Debt relief scenarios mark the start of a round of negotiations that will determine market attitudes in the coming months. In particular, scenarios refer to a combination of restructuring tools, such as: interest rate limits, maturity extensions, and debt repayment linked to economic activity and reform development, with the expected outcome being a 25% reduction in GDP over time. However, until the debt instruments are finalised, markets are expected to show volatility by gradually incorporating in their valuations the size of debt relief under alternative scenarios as well as the package of corresponding obligations (post-memorandum supervision).
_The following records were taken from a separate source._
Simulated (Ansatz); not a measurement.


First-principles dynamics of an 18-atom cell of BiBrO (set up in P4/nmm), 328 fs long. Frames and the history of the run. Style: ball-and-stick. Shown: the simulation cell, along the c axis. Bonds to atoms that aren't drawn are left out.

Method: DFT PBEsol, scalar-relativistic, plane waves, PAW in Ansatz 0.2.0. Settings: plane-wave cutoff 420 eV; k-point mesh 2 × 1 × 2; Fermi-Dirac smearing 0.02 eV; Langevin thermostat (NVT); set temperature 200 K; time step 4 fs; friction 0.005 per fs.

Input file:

Key dates are the IMF Spring Summit on 23 April and the Eurogroup meetings on 27 April and 24 May. 23rd April is an important date for yet another reason; the ratification of the 2017 fiscal figures, which the IMF is expected to take into account in its subsequent positions.
At the same time, the international investment environment has changed since December last year, with markets being particularly cautious with respect to the next steps until the programme completion in August. On the contrary, the yields on Greek bonds remain at attractive levels, a fact that is positive for bond valuations, as in any case, a drop in prices creates opportunities for new investors to enter at even better yields.
Consequently, and despite the international context of increased uncertainty, the Government Bond Index rose to 479 points, i.e.by 2.06% compared to the previous month. Correspondingly, the weighted average yield of the Index declined by 20 basis points to 4.05%, with further declines of up to 3.78% recorded in the first ten days of April. The 10-year bond spread (against the German 10-year bond) recorded a slight increase of 7 bps, reaching 382 bps at the end of March, i.e. reaching close to valuations implied by fundamentals of the Greek economy.
The Corporate Bond Index remained stable in March at 135.7 units with a moderate upward trend recorded in early April towards 136 units. Correspondingly, the weighted average yield of the Index remained close to 2.5%, i.e. slightly increased by 6 bps compared to February.
The recent fall in the economic climate index (ESI) in March may be responsible for the weak upward trend of the Index as it has recorded a small correction from its previous high levels. Specifically, ESI declined to lower levels in March, to 99.8 from 104.3 points, with weaker business expectations being more pronounced in the construction and industry sectors and less in services and retail.
Similarly, but with a relatively weaker decline, the PMI fell to 55 points from 56.1 in February, indicating that the manufacturing sector continued to expand in March. Growth in new orders, purchasing, and production declined as a result of high prices during February, but continued to grow at a strong pace. As a result, business confidence continued to improve in March due to forecasts for high levels of foreign demand.